Here’s an interesting question: Does it matter if the mayor of the “first Hebrew city” of Tel Aviv is a Zionist?

Tomorrow, Israel is going to the polls to elect its municipal legislatures. I wrote here about the race in Jerusalem– still a very tight one–between the secular Nir Barkat and the ultra-orthodox Meir Porush. But Tel Aviv is also electing a mayor. The incumbent, Ron Huldai, a former General and air force pilot, is a good mayor, but not a very popular one. He has “no soul,” former mayor Roni Millo complained, and many agree:

Huldai belongs to the old style of obnoxious politicians who know how to work, not how to talk. He’s an energetic, dedicated mayor with values, but even when he was principal of Tel Aviv’s Gymnasia Herzliya high school he was accused of arrogance when he stood at the gate in the morning and shook the hand of every student who entered. His list of candidates is not exactly thrilling.

Huldai is portrayed, for good reason, as friendly to the rich. He seems to make Tel Aviv less friendly to the young, the bohemian, the artistic, the trendy. All the people, in other words, who make the city what it is. And, yes, many are to the left, even far left, of Israel’s center. Naively–almost comically–to the left.

Huldai’s emerging opposition is Dov Khenin: smart, personable, interested in management, and with a challenging agenda for the city. Oh–and he’s also a communist, a Knesset Member from the Chadash Party. And post-Zionist, or so they say. Khenin has gone a bit shy since he started running for mayor, and is having trouble exactly saying what he believes. “Do you sing Hatikvah, the national anthem?” he was asked by a TV anchor. “I respect the national anthem,” he responded.
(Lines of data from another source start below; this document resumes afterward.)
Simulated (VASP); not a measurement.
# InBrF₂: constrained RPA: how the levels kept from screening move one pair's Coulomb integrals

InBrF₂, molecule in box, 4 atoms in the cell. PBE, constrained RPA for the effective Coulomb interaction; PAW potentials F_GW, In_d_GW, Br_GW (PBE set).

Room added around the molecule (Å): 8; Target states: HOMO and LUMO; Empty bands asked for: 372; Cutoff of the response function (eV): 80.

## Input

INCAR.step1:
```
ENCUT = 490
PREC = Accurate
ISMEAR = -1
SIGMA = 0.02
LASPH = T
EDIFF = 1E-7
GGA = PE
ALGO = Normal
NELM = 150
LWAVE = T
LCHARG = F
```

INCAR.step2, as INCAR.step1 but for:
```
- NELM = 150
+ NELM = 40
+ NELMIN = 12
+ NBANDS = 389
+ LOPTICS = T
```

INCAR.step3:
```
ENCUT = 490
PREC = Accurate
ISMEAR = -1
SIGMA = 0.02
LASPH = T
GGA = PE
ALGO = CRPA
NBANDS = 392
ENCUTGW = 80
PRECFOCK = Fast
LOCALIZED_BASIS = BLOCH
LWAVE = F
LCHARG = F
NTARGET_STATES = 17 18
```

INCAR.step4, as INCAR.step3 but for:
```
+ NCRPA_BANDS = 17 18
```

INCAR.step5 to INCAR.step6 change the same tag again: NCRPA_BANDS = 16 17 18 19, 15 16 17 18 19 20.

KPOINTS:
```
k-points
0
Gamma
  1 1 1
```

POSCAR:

Khenin argues that municipal politics should be about municipal issues, and many among the more trendy Tel Avivians support this claim:

Yes, Dov Khenin is a communist. It is not easy for a Zionist to support a communist. But these elections are municipal, not national. The question that hangs in the balance is not whether Israel will become a state of all its citizens, but whether Tel Aviv will be a city of all its residents. Khenin, for his part, has proven his incorruptibility by adding Likudniks and skullcap-wearing politicians to his list. As such, there is no justification for the ugly campaign being waged against him. He, as well as the political movement he heads, are a reason for national pride, not a pretext for McCarthyist persecution.

Thus, both in Jerusalem and in Tel Aviv, we have competitive races that share an important characteristic:

On the face of it, the campaigns in Tel Aviv and Jerusalem are as different as these cities are from each other – in appearance, lifestyle and temperament. Yet in both races, the contests are between those who represent mainstream Zionism and those with a more narrow constituency aiming to rebrand.

In Jerusalem, this means the ultra-orthodox Porush; in Tel Aviv, it means Khenin. No wonder the other ultra-orthodox party, Shas, has considered endorsing Khenin. Like him, they care about the poor, and propagandize against the rich. Like him, they don’t much care for the Zionist cause.

Huldai is leading in the polls, but municipal politics, even more than national elections, are all about turnout, and it seems now that Khenin has the more enthusiastic constituency. It should also be said that he made this race much more interesting, partially by way of making young people more interested in their local politics, but also by forcing upon many the need to choose camps. He’s split the city electorate into those who do not really care if their mayor is a Zionist, and those who have suddenly discovered that they do care. I know people who generally don’t care about the mayoral race, but will go the polls tomorrow just to make sure that they do not wake up the next morning with a mayor who “respects” the national anthem, but does not sing it.